ENGLISH 4270/5250 SUMMER
2018
Second Essay Assignment
Essays
are due by Monday, June 25; they should be
typed, double-spaced, and ±1800 words in a 12-point font. Please submit them
electronically to fgrady@umsl.edu.
In
considering these topics, bear in mind that they are starting points, and that
simply answering in sequence the questions below will not produce a good or
even a coherent essay. Develop your own
particular thesis, and be sure to support your argument through frequent and
specific reference to the text. Please
let at least one human being proofread your essay before you hand it in, and don’t
use the word “mindset.”
1. Design your own topic, of
suitable specificity and sophistication, about something that interests you in Sir Gawain and the Green Knight or Piers Plowman. Provide me with a
one-paragraph description of your topic no later than Friday, June 22. Feel free to consult with me in developing
this topic; discussing it with your classmates is highly recommended, too.
2. Do you think that Sir Gawain and the Green Knight and Pearl were written by the same person?
3. Sir Gawain and the Green Knight is a great compare-and-contrast
poem, because it seems to have (at least) two of everything: two courts, two
holiday celebrations, two bargains, two important symbols (see above), two
kinds of hunting, etc. Write an essay
about parallels and contrasts and their structural and thematic importance in SGGK.
4. We learn at line 2456 of the
2530-line Sir Gawain and the Green Knight
that Morgan le Fay, King Arthur's half-sister and Gawain's aunt, has been
responsible for putting the events of the poem in motion. This is typical behavior for Morgan in the
Arthurian legends, but in this poem her appearance--or rather, her
mention—raises another question. Does a
revelation so late in the poem demonstrate how the courtly world tries to
marginalize women and downplay their power, as some critics (like Fisher) argue,
or does it indicate that women are so powerful and disruptive to the chivalric
order of things that they can't be excluded or hidden despite the best efforts
of manly knights (as Heng suggests)?
With
this question in mind, write about the role of women in Sir Gawain.

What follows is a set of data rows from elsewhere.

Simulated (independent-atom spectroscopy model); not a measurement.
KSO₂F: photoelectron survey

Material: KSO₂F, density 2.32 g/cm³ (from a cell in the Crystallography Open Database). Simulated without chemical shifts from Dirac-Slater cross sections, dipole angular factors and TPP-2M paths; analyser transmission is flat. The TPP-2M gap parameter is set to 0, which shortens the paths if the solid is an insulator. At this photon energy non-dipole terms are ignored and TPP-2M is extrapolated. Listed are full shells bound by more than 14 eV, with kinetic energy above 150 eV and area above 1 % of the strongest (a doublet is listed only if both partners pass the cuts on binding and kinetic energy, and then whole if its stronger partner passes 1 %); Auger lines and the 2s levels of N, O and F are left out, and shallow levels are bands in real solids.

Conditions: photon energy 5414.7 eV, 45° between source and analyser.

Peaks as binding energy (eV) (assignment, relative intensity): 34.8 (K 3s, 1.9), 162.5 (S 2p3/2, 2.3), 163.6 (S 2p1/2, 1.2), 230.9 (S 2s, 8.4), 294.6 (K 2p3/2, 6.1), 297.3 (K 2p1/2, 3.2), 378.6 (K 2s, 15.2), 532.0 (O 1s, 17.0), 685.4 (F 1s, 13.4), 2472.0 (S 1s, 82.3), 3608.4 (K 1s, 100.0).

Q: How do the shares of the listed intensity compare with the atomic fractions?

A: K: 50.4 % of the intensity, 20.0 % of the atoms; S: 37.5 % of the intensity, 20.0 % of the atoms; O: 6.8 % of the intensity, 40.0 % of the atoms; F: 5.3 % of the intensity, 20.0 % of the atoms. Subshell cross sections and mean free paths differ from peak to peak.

5. Write an essay about the attitudes
towards pilgrimage that are displayed in Piers Plowman and Mandeville’s Travels.
6. Discuss how the authors of Pearl and Piers Plowman characterize, define, represent, employ, satirize,
undermine, invest in, manipulate, authorize, or otherwise make meaningful their
poems' narrators. (In other words,
compare and contrast them.) What do we learn from and about them? What do they learn? How do they interact with other
characters? What, if anything, do they
have in common?
7.
Write an essay about one of
the following topics in Piers Plowman,
referring to its importance in at least
two different places in the poem.
(a) poverty (d) restitution/repayment of debts
(b) Conscience (the personification) (e) money
(c) clergy (i.e., clerics) (f)
labor (and / or its opposite)
8. Piers Plowman appears in five manuscripts with Mandeville’s Travels, more often than with any other contemporary
work. What would lead the compiler of a
manuscript to put these two works together in the same MS? How would you describe the interests of a
patron who might order such a manuscript made? What, in other words, do these
texts have in common? What kind of pair
do they make?
9.
"Is Langland mainly concerned with the redemption of society or with that
of the individual?" This question has produced many divergent answers in
the criticism of Piers Plowman, and
now you get to take your place in the ongoing conversation. In articulating
your position, you might find helpful James Simpson's recent observation that
"Langland's conception of what it is to be a person is different from our
own. One of these differences concerns the intimacy of relationship between the
self and institutions in Langland's poem"--for example, the close
identification of Conscience with the Church in the last two passus.